Skip to main content

Automated dbt Integration with Holistics via GitHub Actions

Knowledge Checkpoint

We think it would be best if you have a clear understanding of these concepts before reading this documentation:

To get dbt’s metadata into Holistics, we have to manually upload the manifest.json file using Holistics CLI. This is described in details here.
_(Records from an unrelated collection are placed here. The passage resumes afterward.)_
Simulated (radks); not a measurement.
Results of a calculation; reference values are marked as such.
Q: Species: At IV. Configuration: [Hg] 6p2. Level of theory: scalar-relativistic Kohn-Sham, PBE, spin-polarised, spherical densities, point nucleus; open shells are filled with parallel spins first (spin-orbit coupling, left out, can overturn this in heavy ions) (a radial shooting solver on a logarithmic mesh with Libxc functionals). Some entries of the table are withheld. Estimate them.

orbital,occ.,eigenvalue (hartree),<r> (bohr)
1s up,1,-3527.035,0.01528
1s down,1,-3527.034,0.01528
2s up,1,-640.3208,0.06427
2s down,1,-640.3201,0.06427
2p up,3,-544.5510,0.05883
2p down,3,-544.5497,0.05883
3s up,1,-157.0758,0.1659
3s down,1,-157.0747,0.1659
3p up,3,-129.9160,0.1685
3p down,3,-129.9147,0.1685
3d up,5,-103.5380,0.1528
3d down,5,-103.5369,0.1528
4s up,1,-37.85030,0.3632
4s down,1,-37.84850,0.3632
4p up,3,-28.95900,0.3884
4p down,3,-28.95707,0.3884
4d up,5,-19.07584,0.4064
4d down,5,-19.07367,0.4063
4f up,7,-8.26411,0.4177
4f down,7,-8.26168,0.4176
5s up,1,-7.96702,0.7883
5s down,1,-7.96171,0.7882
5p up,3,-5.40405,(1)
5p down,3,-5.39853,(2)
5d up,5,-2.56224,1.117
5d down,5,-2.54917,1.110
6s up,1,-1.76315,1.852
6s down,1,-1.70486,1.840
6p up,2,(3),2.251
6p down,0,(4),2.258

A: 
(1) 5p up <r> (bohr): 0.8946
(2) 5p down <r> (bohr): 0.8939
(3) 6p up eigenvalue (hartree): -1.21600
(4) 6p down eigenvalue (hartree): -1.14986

To automate this process, we can integrate it as part of a CI/CD workflow such as Github Actions.

Prerequisites

  • We will assume that you are already familiar with the tools mentioned in this guide. Refer to Knowledge Checkpoint box at the top of the guide for the list of necessary concepts/ tools.
  • You must already have a working dbt project, with valid database credentials. In this guide, we will use BigQuery, but the approach remains the same with other databases
  • You must already have a Holistics API Token. If you are unsure how, please refer to the Getting Started guide.

Outcome

Upon reading this guide, you should be able to create a Github Actions workflow that generates manifest.json file from the main/master branch of your dbt project, and uploads this file to Holistics using Holistics CLI. This workflow can be triggered:

  • manually
  • with a fixed schedule
  • or by a Pull Request’s merge event.

Step-by-step Guide

Example of a dbt profile that we use this guide:

holistics-bigquery:
target: prod

outputs:
prod:
type: bigquery
method: service-account
project: <your-bq-project-name>
dataset: dbt
threads: 32
timeout_seconds: 300
priority: interactive
keyfile: "specify_your_keyfile_path_here"

You can either use Service Account File by specifying a keyfile or use Service Account JSON on production environment.

Prepare necessary credentials with Action secrets

To use sensitive data like credentials in a workflow, the recommended way is to create and store them as Action secrets. Refer to this guide for more information.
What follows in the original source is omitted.